If the grip of an authoritarian regime ever loosens and China seeks a richer moral imagination, it must allow the civic and religious actors that cultivate grace, mercy, and second chances to flourish. When moral language is monopolized by the state and decades of atheist, materialist education teach people to equate dignity with wealth and conformity, a meme like the kill line feels like common sense.
There are practical steps we can take from this side. The meme began with an account by a single visitor whose short stay was amplified into a moral accusation. That should remind us that the Chinese students, tourists, and scholars who still pass through the United States are among the few channels who can carry a more accurate picture back through the firewall, even as AI-empowered censorship tightens control over cyberspace.

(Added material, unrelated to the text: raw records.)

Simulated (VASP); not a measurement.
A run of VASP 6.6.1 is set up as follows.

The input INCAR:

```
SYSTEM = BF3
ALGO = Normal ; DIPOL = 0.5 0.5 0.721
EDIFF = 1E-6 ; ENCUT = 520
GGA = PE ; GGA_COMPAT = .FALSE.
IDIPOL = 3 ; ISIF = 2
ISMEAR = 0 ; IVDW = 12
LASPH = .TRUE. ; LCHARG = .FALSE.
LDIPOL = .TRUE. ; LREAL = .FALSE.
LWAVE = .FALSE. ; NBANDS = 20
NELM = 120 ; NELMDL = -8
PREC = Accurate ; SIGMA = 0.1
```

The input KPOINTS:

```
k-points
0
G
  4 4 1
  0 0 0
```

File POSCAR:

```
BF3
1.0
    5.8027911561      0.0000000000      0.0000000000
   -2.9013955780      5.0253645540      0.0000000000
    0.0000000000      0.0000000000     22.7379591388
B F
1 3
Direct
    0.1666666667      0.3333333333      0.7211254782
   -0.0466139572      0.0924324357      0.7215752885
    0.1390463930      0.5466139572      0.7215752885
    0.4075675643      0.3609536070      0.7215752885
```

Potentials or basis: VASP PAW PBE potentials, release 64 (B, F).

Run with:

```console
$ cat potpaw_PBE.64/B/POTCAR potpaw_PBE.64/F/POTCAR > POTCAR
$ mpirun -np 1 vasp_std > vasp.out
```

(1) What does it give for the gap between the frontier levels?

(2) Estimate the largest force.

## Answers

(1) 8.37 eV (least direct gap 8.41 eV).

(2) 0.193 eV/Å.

Policymakers, foundations, universities, and local communities should treat those encounters as critical opportunities for durable influence. Most Chinese students in the United States are in STEM programs and often have little structured exposure to American civic life beyond campus. It is imperative to design culturally sensitive civic engagement programs or service learning partnerships that invite international students to witness the essence of American civic and religious life. For example: listen to public debates, attend court proceedings, learn rule-of-law principles, observe religious services, experience a free press, volunteer at soup kitchens, join Thanksgiving dinners, or visit recovery groups.
Imagining a genuinely plural, caring Chinese society requires legal and civic space where the state cannot dictate whom people should care for or what sentiments they may express, and where religious communities, nonprofits, and grass-roots associations—can flourish and do the everyday work of making God-given dignity evident. That is the only way to weaken the “kill line” and turn it into a lifeline.